It is the safety data sheet of a Spanish chemical supplier that in theory could be looking for an English-language translation at a reasonable cost. Thinking that a machine translation would be economical and efficient, if only just as a start, it puts the safety data sheet through the grinder.
But the results spit out by a machine translator, as the company soon realizes, are less than stellar. All this formulaic, technical language from the safety data sheet, or ficha de datos de seguridad, turns into something monstrous and unintelligible in the target language, and it’s almost too horrific to describe. The English-language target text seems like an absurd jumble of nonsense, and the machine-translation output was, in this case, misleading and ineffective.
What the human translator can make, and what machine translation tends to overlook entirely, is a comparison of what are called in the translator’s practice parallel texts, which are supposed to exemplify the terminology and context of the source language in its target-language equivalent. By comparing source- and target-text documents that are equivalent in a given field, context, or industry, the translator can assess the differences and determine how much translation is actually necessary, and how much would be reinventing the lexical wheel.
And while it’s certainly correct that some bad machine translation might not be representative of the capabilities of modern-day technology, it’s also true that an effective and studied comparison of the specialized language and context of these kinds of documents would be more suited to a human being than to a machine, and for the following reason: machines can’t yet account for all the contextual subtleties and implications of a text. They have significant semantic (or we could say connotative) limitations that are the bread and butter of the human translator and, in particular, of any professional translator worth his salt.

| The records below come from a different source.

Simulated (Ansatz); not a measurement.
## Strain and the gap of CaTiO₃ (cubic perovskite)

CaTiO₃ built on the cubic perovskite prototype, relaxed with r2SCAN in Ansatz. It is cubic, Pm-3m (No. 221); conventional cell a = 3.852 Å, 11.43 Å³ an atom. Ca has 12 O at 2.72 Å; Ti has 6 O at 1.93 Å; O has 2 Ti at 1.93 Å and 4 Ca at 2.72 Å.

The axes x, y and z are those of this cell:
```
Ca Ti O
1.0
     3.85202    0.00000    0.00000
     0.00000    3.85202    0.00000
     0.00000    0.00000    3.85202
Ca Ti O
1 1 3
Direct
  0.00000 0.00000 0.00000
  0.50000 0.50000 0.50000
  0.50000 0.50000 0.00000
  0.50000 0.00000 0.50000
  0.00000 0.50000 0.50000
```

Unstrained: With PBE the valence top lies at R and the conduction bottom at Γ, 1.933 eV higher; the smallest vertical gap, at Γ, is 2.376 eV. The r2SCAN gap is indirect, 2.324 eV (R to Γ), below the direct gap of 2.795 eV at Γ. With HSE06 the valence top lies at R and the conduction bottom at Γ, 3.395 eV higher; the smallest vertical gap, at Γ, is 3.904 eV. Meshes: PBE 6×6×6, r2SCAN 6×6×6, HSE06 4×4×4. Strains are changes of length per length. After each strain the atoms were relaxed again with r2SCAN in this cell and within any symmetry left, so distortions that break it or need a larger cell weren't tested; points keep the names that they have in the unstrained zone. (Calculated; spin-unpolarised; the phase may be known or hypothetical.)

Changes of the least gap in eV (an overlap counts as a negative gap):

In many cases, machine translation is completely crude and inadequate; in others, merely sufficient without the more studied approach of an at-length comparison; and in a number of others, impressively accurate, especially in those where language is highly repetitive and there is no need for extensive cross-checking or contextual inferences like those to be found, for example, in literature, commerce, public relations, marketing, subtitling, or any other creative field where the context and connotative variety of a text brings out, to put it one way, the deficient humanity in the machine translator.
And in view of this article, another category to be included on occasion among these creative fields and text types—and more often than one would expect—would be technical data sheets. May the technical translator steer clear of all egregious pitfalls.